U.S Secretary of State Warren Christopher.
During his trip to Ethiopia in October, U.S. Secretary of State Warren Christopher declined the Ethiopian government’s invitation to hold a joint press conference upon his arrival in Addis Ababa. This was in response to a CPJ mission report that details the legal harassment and imprisonment of Ethiopian jour- nalists and the government’s exclusion of the private press from official press conferences.
Christopher instead held a news conference in his Addis hotel to which both official and independent media were invited, along with the traveling press. In a public statement, Christopher told reporters: “Ethiopia has made progress in human rights during the past five years, but the United States wants to see more. One of the areas of our concern is the freedom of the press and the treatment of journalists.”
State Department spokesman Nicholas Burns told the Committee’s chair, Kati Marton, that CPJ’s report Clampdown in Addis: Ethiopia’s Journalists at Risk led to the change in the secretary’s plans.
Christopher raised the issue of press freedom in discussions with the prime minister, and he met privately with a group of independent journalists and representatives from opposition groups and human rights organizations to discuss their concerns about the government’s treatment of the private press.

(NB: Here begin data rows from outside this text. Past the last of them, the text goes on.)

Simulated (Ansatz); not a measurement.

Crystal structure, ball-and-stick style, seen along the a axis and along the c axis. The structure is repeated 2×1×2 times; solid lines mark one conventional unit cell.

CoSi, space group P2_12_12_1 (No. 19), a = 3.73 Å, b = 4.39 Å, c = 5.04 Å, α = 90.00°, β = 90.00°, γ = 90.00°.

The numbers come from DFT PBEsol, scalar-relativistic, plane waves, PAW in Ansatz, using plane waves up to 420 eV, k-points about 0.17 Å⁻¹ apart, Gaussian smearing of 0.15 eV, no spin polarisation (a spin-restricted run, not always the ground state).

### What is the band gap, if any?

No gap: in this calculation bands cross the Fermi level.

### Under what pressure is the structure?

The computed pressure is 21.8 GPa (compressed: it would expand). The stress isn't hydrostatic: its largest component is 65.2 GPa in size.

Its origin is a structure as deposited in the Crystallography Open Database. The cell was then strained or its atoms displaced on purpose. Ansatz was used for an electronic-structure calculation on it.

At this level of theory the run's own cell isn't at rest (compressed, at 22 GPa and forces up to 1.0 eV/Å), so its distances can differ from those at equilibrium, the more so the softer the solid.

The Committee’s report is based on a fact-finding mission conducted last May by Africa program coordinator Kakuna Kerina, who wrote the report, and CPJ board member and Newsday U.N. bureau chief Josh Friedman, who wrote the report’s introductory essay. Based on more than 50 interviews with government officials, journalists, and other sources, the report documents how independent journalists are regularly harassed, censored, and jailed under the provisions of a restrictive press law enacted in 1992. The repressive climate exists despite promises of press freedom made by the Transitional Government of Ethiopia (TGE) in 1991 and by the recently elected Prime Minister Meles Zenawi, who served as TGE president. Clampdown in Addis, which was released on Oct. 7–the day Ethiopia’s Parliament reconvened to address key media issues–made several recommendations to the Meles administration and called on the United States and other Western countries to take a more aggressive role in encouraging the Ethiopian government to uphold guarantees of press freedom.
“Secretary of State Christopher’s position is a welcome step toward what CPJ hopes will be a continued U.S. government commitment to press freedom and support for Ethiopia’s independent journalists,” said Kerina. “We look forward to the time when the Ethiopian government views the private press as an ally, not an enemy, in the democratic process.”